The department is committed to developing a more global history of art, moving beyond traditional, Eurocentric canons and methodologies. With support from the University’s Global Humanities initiative, we have introduced a new scheme of Visiting Professorships in Global Arts based in the department. In 2021-22 we welcome leading specialists in African, Asian, and Islamic art as our first three Visiting Professors, for further details of the appointees and their activities see the dedicated webpage.

Cambridge Visual Culture (CVC), an interdisciplinary centre that integrates department with colleagues in the university museums and other clusters of visual research across Cambridge, has a key role in taking our global agenda forwards. Recent events organized and supported by the CVC include research seminars on African Americans in Soviet Art and Chicana art in the United States, together with a major conference on post-colonial approaches to Latin American art. CVC identifies synergies and knits together initiatives across departments, museums and colleges, for example the exhibition on the Pakistani American artist Shahzia Sikander at Jesus College and associated symposium.

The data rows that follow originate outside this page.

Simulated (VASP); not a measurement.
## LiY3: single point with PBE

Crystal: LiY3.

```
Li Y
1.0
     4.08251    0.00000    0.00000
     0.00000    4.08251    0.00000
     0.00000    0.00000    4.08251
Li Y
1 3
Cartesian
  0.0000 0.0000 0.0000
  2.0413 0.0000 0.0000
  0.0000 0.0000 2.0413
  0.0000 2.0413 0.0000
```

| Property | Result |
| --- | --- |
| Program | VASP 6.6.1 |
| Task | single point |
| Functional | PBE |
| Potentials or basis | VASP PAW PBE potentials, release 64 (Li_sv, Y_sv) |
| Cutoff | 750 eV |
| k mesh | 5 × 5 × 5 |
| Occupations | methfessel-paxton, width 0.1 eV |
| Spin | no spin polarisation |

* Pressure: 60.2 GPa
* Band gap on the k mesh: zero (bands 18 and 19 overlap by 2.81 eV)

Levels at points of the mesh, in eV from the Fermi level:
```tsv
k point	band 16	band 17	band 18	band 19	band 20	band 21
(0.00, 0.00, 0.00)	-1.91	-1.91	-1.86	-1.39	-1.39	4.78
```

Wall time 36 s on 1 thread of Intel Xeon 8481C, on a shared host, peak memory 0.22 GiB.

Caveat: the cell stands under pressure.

In its drive towards a more global art history, the Department has encouraged applications to major funding bodies by early career scholars. In recent years we have welcomed Leverhulme Early Career Fellows working on late Ottoman visual and material culture, contemporary Latin American art, and now cultural exchange in the Early Modern Mediterranean. Our research-led teaching has led to a significant renewal and expansion of our curriculum, encompassing both our first-year core teaching and advanced options in the Global Middle Ages, Chinese art from the Bronze Age to Mao, medieval Islamic art, and post-war conceptual and protest art in Latin America. We are also extending our horizons through our multiple research seminars, which increasingly have a global scope (for example, our current series On the Move – Artists, Ideas, Objects, convened by our graduate students). The Kunst graduate seminar on the German foundations of global art history, hosted by the Department and the Ecole Normale Supérieure, has an attendance of fifty graduate students and faculty from all over the world, attracting a larger audience since going online. Our annual Slade lectures provide further opportunities to bring eminent scholars to Cambridge from underrepresented fields in the University, with recent and future series on art and anthropology, Mesoamerican visual culture, and Indian art of the Early Modern period.

Research by existing staff has also moved beyond Eurocentric canons. Polly Blakesley’s publications and exhibitions on Russian art shed new light on this hitherto neglected area. Laura Slater and Donal Cooper are developing their research interests in the medieval and Renaissance Mediterranean as an arena of cultural exchange, building on the pioneering work of our Professor Emerita Deborah Howard. Caroline Van Eck’s brings an interdisciplinary aspect to the global through her work bridging anthropology and art history.